Google New Logo Design, According To Experts: Headway Onward Or Nosedive Downhill?
By Staff Reporter | Sep 02, 2015 06:25 AM EDT
Google's ingenuity knows no bounds. That is a known fact what with all those google doodles that are so interactive you just can't wait for the next one to come out. But after unveiling their brand new logo as a kick off for their makeover, Google gets you even more impressed.
Shedding from a serif to a more modern sans serif typeface but still faithful to the same color combination of blue, red, yellow and green that has defined the company since 1998, this leading tech giant is keeping up with the hype of the mobile market by adapting its desktop-era logo to a slicker redesign.
Six simple letters on a plain white page. That's the simplest description you can give to Google's newest logo.
The new logo is not just a new logo. Google reportedly created the look as a way to introduce its new "identity family," showing the different ways Google works for consumers, including mobile phones, TVs, watches, dashboard in cars and desktops — a one-way ticket to everything.
You can view the newest elements here, as presented by The Next Web.
The official blog of Google takes us back to the history of the search engine's logo in this video.
Even if the new Google logo brings seamless computing across an endless number of devices with different kinds of inputs like tapping, typing and talking, the reception of the logo was not as how people expected it to be.

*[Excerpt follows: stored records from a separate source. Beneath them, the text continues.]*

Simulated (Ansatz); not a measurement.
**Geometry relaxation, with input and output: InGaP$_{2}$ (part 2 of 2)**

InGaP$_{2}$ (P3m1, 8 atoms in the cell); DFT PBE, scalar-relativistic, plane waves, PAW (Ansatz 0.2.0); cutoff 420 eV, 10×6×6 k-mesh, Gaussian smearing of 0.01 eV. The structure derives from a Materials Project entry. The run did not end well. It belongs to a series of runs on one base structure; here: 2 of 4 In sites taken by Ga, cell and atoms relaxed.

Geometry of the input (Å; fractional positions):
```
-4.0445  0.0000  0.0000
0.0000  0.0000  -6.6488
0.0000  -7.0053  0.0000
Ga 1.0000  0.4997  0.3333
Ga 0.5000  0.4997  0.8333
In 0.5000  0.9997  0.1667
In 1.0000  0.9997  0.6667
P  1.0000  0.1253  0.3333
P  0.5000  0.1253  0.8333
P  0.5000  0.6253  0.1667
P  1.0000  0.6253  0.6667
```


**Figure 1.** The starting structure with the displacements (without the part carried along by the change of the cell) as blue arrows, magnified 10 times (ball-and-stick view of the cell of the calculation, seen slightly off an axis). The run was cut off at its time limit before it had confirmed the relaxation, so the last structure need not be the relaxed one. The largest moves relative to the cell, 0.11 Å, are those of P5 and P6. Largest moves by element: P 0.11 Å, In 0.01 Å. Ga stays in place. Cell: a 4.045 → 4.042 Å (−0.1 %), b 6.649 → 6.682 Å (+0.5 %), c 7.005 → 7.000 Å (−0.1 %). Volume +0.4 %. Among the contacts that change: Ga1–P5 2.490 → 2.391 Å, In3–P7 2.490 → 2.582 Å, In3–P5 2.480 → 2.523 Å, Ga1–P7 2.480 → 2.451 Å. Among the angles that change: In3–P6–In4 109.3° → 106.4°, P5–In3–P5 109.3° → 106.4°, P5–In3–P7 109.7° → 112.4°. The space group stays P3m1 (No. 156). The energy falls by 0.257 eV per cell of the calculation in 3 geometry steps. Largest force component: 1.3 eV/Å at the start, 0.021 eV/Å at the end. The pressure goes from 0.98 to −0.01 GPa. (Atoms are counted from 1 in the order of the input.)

"It's gotten clean, which means it's legible and easier to reproduce. From a practical point, I can understand that, but I think they lost some visual cues," said Mark Fox, who teaches at California College of the Arts.
"Generally, it's cleaner, but by being cleaner and simpler, it's lost some of its distinction," said Angie Wang, a professor who teaches typography also at California College of the Arts. "In simplifying, they've sort of eradicated the humanistic tendencies. Is that good or bad? It depends on what they're trying to achieve."
Supporters and critics of Google's new logo agree on one thing though: The new customized font is unlikely to cause such an uproar.
"When you're a brand as big as Google, it's scary to introduce a new logo but it's still very on-brand. I don't feel like I'm disconnecting. They still kept the core essence. That's a hard thing to do," said Brian Hoff, a former Apple worker who now runs his own digital design firm.
"It's very drastic," said Matt Luckhurst on Mercury News, who has worked on rebranding projects for Airbnb and Spotify and helped craft the logo for Facebook's new personal assistant. "This looks like something made in 2015. It's clearly designed to be friendly, to be legible. It feels very elemental, like learning how to write something at school."
Luckhurst said it also aligns with Alphabet, the newly formed umbrella company of which Google is now a wholly owned subsidiary.
Despite all these issues however, Google admitted, "this isn't the first time we've changed our look and it probably won't be the last, but we think today's update is a great reflection of all the ways Google works."
Meanwhile, before any of these changes, the tech company announced that it would rebrand itself as Alphabet. This new holding company, will preside over a collection of companies, the largest of which will be Google as mentioned earlier.
For the meantime, we'll just have to see the new design roll out across their products in the coming months. No less from the company who has become its own verb in the dictionary, aye?